Throwing her fist into the air still clutching the flag she had just grabbed from the belt of her opponent, Megan Simpson yelped with elation and ran to the sidelines with her teammates.
The 4-foot, 6-inch eighth-grader weighs in at 65 pounds but for a while on Friday, she was a football star.
Her team, the Verity Ventures, was fighting it out on the hallowed field of Putnam Stadium with another squad of Verity girls, the Dream Team, in what is fast becoming a yearly tradition of powderpuff football.
The girls took the field early on a sun-lit afternoon to the cheers of the assembled student body, the Dream Team in hot pink T-shirts and the Ventures clad in fluorescent green.
Also cheering them on were two squads of elite cheerleaders, boys selected by the girls on the teams.
The boys embraced their roles, shaking pompons and wearing tutus in their teams’ colors.
“It’s the second year we’ve done this and they love it,” said physical education teacher Amy Prichard. “For these girls to play in Putnam Stadium, they’re rock stars.”

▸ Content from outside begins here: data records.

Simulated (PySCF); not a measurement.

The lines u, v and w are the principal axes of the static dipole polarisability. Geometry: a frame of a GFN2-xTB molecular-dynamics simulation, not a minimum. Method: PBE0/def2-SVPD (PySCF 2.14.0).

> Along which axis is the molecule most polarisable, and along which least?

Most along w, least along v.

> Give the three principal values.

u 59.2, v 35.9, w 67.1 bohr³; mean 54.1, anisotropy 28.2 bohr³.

The girls in Prichard’s class have been practicing for more than a month, and for most of them it meant starting from absolute scratch, learning the rules of a game most of them had never played before. “They go to ball games but for most of them the games are about socialization. I want them to understand the sport,” Prichard said.
With the assistance of some boys on the eighth-grade team, she drilled them in basic plays. “It was very confusing at first because there are so many positions and plays. It’s a lot to keep in your memory,” Megan said.
“Most of them are girly girls and didn’t have a clue,” said her teammate Miranda Moore, who knows a bit about the game from her brother.
The cheerleaders took it as an honor to be chosen, said T.J. Love, who wore a matching pink headband with his tutu. “It makes me feel special that they’d want me.”
It’s all about school spirit, not just for the players and cheerleaders but the rest of the kids. “Especially the seventh-graders. They’ll see how much fun we have and they’ll want to do it,” he said.
The girls said they are hooked on football now, and if they had their way would play it as a regular sport. “It would be cool to have regular teams. It would be good for girls who aren’t in other sports and since it’s flags, it’s not so aggressive,” Megan said.
While adding girls’ football to the regular sports curriculum may not happen, the girls at least are learning that it’s not just for boys, according to Prichard. They will learn to be strong young women and reach beyond stereotyped roles.
“They’re giving 110 percent,” she said at halftime. “I’m proud of them. I want them to appreciate physical fitness.”